Saturday, December 15, 2007

The high human cost of inverted logic - policymakers assert that environmental protection, not environmental degradation, obstructs economic growth.

As world leaders meet in Bali to discuss Earth's rising temperatures, climate change is emerging as the central threat to our world's economic growth. The unprecedented attention to the issue is timely, but the crucial question is what national policy leaders will actually do to confront the underlying causes of climate change.
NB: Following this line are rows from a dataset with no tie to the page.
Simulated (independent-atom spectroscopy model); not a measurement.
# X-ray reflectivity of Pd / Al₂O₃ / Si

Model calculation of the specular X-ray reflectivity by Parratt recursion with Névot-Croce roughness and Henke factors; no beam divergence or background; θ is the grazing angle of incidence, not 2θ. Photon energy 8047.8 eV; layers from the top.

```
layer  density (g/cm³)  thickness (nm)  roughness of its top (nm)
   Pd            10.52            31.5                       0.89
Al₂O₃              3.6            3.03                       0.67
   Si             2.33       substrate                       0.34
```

The root cause of climate change is environmental neglect, and related energy inefficiency accompanying the drive for rapid growth. Sadly, most policymakers and their economic advisers have wrongly held the view that it's environmental protection, not environmental degradation, that obstructs growth. This inverted logic comes at a high human cost.

While the world economy expanded sevenfold over the past century, global population increased from 1.6 to 6.5 billion, the world lost half the tropical forests, and carbon dioxide levels rose to 380 parts per million (from the pre-industrial 280 ppm). A rise in temperature of 0.74 degrees Celsius in the past century is causing sea levels to rise, melting glaciers and destroying biodiversity. Once CO2 levels exceed 450 ppm, the change in temperature could top the pre-industrial era by two degrees Celsius, enough to trigger massive climatic instability.

Aside from the global impact, the local damages of environmental devastation are great too. The losses in health and worker productivity from just particulate air pollution amount to 2-3% of GNP in some Asian countries. Water stress and losses from water pollution pose immediate threats to health and well-being, and such distress is on the rise. Deforestation and soil erosion are compounding the damages of natural disasters such as floods and wind storms - especially for the poorest, most likely to be in harm's way.

Along with this picture of environmental decay, there is the story of growth delivering social gains for the people. Where it has occurred, sustained growth has been the most powerful means to reduce poverty. East Asia may be the most striking example of the gains, where growth averaged more than 8% yearly for the past 25 years, and some 600 million people were lifted out of poverty. Developing countries still have to grow a great deal as their average income is still one-sixth that of rich nations.

So the question is how a country can continue to grow quickly without allowing environmental neglect to derail the process. The remarkable fact is that taking preventive measures to address the environmental concerns is a lot cheaper than waiting for the damage to occur and then trying to take curative actions - whether it's curbing water pollution or putting in adaptive reinforcement of structures in disaster-prone areas.